Activity at the volcano has continued at a low level over the last 24 hours. Another earthquake swarm occurred today. Visibility has been variable throughout the day, but some good views of the dome were obtained in the afternoon. Observations seem to indicate that the height of south-east part of the January dome has increased markedly.
The seismic activity at the volcano was again dominated by a swarm of volcano-tectonic and hybrid earthquakes between 3:27 am and 11:21 am today. This swarm was more intense than the one which ended early yesterday afternoon. A total of 29 volcano-tectonic and 62 hybrid events were recorded during the reporting period, and most of these occurred during the swarm. The volcano-tectonic events were located at depths of 1 to 4 km below the crater. 23 small to moderate sized rockfall signals were also recorded by the seismic network. One regional earthquake was also recorded by the seismic network at 4:20 am. Medium amplitude tremor on several stations began at approximately 4.00 pm yesterday afternoon, peaked at around 5.00 pm and had ended by 5.30 pm yesterday. Low amplitude tremor has been recorded on the Gages seismic station from midnight until mid morning and then recurred between noon and 4.00 pm.

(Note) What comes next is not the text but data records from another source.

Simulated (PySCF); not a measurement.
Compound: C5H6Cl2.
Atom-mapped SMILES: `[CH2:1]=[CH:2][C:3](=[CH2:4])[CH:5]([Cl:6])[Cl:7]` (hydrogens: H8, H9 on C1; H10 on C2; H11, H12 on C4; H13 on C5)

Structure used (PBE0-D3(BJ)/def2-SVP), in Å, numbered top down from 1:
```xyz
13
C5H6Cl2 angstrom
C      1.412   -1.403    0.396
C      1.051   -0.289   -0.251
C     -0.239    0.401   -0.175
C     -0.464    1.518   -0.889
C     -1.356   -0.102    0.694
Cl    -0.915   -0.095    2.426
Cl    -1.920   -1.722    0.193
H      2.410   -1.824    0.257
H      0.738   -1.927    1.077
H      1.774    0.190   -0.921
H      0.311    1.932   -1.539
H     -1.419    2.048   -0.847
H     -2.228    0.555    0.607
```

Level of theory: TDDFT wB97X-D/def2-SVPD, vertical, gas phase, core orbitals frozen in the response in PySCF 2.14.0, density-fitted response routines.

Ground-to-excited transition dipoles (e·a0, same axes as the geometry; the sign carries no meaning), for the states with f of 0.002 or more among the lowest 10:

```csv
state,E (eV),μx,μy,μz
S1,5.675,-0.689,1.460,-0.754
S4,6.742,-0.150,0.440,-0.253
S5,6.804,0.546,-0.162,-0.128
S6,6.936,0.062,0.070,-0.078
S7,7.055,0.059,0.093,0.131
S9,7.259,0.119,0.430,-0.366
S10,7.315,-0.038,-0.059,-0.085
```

The summit of the volcano was visible for a short period this afternoon and good views of the dome were obtained from the helicopter and from Whites. Observations indicate that the dome within the January scar has grown upwards by at least 30 m since 18 February, and there is now a small summit spine on top of the January dome. The south-east flank of the dome has been modified by avalanching and two large blocks formerly on the talus slope have now disappeared. Small rockfalls and pyroclastic flows continue to come off the north and south-east flanks of the dome, and one small pyroclastic flow from the north flank gave rise to some ash over Plymouth at 3.15 pm. Galway's Wall has deteriorated only slightly since it was last seen on February 18.
EDM measurements were made today on the northern triangle between St George's Hill, Windy Hill and Farrells. The Farrells-Windy Hill line shortened by 7 mm and the Farrells-St George's Hill line lengthened by 5 mm since they were last measured on 13 February.
The volcano remains active and potentially dangerous. The dome is currently larger than ever before, and so further dome collapses and pyroclastic flows are expected. These will probably follow the recent pattern, but a change in the activity could occur at any time. People entering Zone C are reminded to remain alert at all times, and spend the minimum possible time in the evacuated zone. The ash levels in Plymouth are hazardous, especially during dry, windy weather, and so it is essential to wear masks in areas affected by ash. The Tar River Valley and the upper Galway's area are very dangerous and should not be entered at any time.